Arts & Culture

Empty Bowls art show, chili cookoff to benefit Kansas Food Bank


This bowl, “Sprigged Bowl” by Joyce St. Clair, will be part of the Empty Bowls live auction on Oct. 24.
This bowl, “Sprigged Bowl” by Joyce St. Clair, will be part of the Empty Bowls live auction on Oct. 24. Courtesy photo

A $20 bowl of chili may seem a little expensive, but Brenda Lichman wants to put that all into perspective for you.

You’re getting an art show, a tasting party, a souvenir and, of course, a chance to do something good and vital for the Wichita community.

You pay your $20 ($10 for students), pick out a colorful bowl from about a thousand hand-made, one-of-a-kind bowls that you can use to sample up to 20 kinds of chili donated by chili aficionados and local restaurants including Tanya’s Soup Kitchen, Marriott and Sodexo.

Between 30 and 50 of the more exotic, artistic bowls – some from well-known artists and local celebrities – will be on display and sold in a silent auction as art pieces for additional funds.

All proceeds go to the Kansas Food Bank.

And you get to take your bowl home as a souvenir.

“We’ll even help you wash it,” says Lichman, ceramics artist and adjunct lecturer in the Wichita State University ceramics department.

Lichman first got the idea of pairing a ceramics show with a chili cook-off to benefit the hungry when she was at her previous position at the University of North Texas.

“I am an artist and a teacher, and I spend a lot of time alone in the studio. I wanted to find a way to use my art to help others,” says Lichman, who has been at WSU for five years.

As a result, she became involved with the North Texas Food Bank, where local artists donated items to auction to raise funds.

“I became passionate about it and wanted to inspire my students to do the same. I wanted to teach them that we all have our own strengths and that we can use our pottery talents to help people. And we didn’t need a lot of money to do it,” Lichman says.

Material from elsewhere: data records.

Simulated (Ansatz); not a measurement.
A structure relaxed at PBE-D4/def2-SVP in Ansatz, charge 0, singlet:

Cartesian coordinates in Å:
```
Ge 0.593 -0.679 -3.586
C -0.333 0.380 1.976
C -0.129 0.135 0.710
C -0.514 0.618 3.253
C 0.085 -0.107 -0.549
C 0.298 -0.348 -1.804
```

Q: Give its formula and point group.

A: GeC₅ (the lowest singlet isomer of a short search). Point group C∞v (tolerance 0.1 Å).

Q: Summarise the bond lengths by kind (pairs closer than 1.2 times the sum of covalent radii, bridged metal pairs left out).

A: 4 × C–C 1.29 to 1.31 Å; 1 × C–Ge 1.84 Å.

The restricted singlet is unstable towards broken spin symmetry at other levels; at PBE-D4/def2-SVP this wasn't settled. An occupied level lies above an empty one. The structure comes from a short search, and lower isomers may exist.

“When I left North Texas, they told me to keep that passion alive,” she says.

In Wichita, she organized a few small ceramics shows to do just that. Then last year, she went big time, involving WSU, particularly the School of Art, Design and Creative Industries, the WSU Ceramics Guild, the Elliott School of Communication and the WSU Hunger Initiative – all to benefit the Kansas Food Bank.

“Our goal was $10,000 and we came very close: $9,500,” Lichman says. “It was so well-received we want to double the goal every year. This year it’s $20,000. I have a five-year plan to reach $150,000.”

At that point, Lichman says, she wants to shift the effort from growth to maintenance.

“We want to become a permanent part of the community for the Food Bank. We want people to look forward to us every year. We want people to look at the donated bowls and realize how many empty bowls there are to fill around the country.”

The philosophy behind the effort is to find “innovative solutions to hunger awareness through clay, community and conversation.”

“We want to get everybody involved. We’ve already involved the Ceramics Guild, WSU students and volunteers who took classes in pottery to make bowls, both formed and thrown on a potter’s wheel,” she says. “We’ve reached out to the Girl Scouts and some urban preparatory schools for after-school projects.”

Most of the bowls are very functional for eating chili, Lichman says, made with lead-free finishes and safe for microwave and dishwasher use.

The sculptural and exotic bowls – some several feet across – selected for the exhibit will be judged by Newton ceramics artist Conrad Snider and Emma Draghi, a ceramics artist from Florence, Italy, who will be artist-in-residence at WSU for two weeks. The internationally known Draghi will also contribute one of her works for the auction.

“I see this growing as more people become involved,” Lichman says. “By the third year, we may have to move off campus to find more room. That would be great.”

If you go

Empty Bowls exhibit and chili cookoff

What: Exhibit and auction of donated ceramic bowls, some by well-known artists and local celebrities, plus chili feed to benefit the Kansas Food Bank

Where: Ulrich Museum of Art, 1845 Fairmount, on WSU campus and Henrion Hall, ceramics building just east of the Ulrich

When: Exhibit is Oct. 17-25 at the Ulrich (11 a.m.-5 p.m. Tue.-Fri., 1-5 p.m. Sat.-Sun.); chili cook-off and silent auction is 11 a.m.-2 p.m. Oct. 24 at Henrion Hall.

Admission: Exhibit is free. Cook-off is $20 for adults, $10 for students. Admission entitles person to select a bowl from the hundreds of hand-made donations to sample up to 20 kinds of chili and then keep as a souvenir. A $50 early-bird ticket will let people get first pick of the bowls at 10 a.m.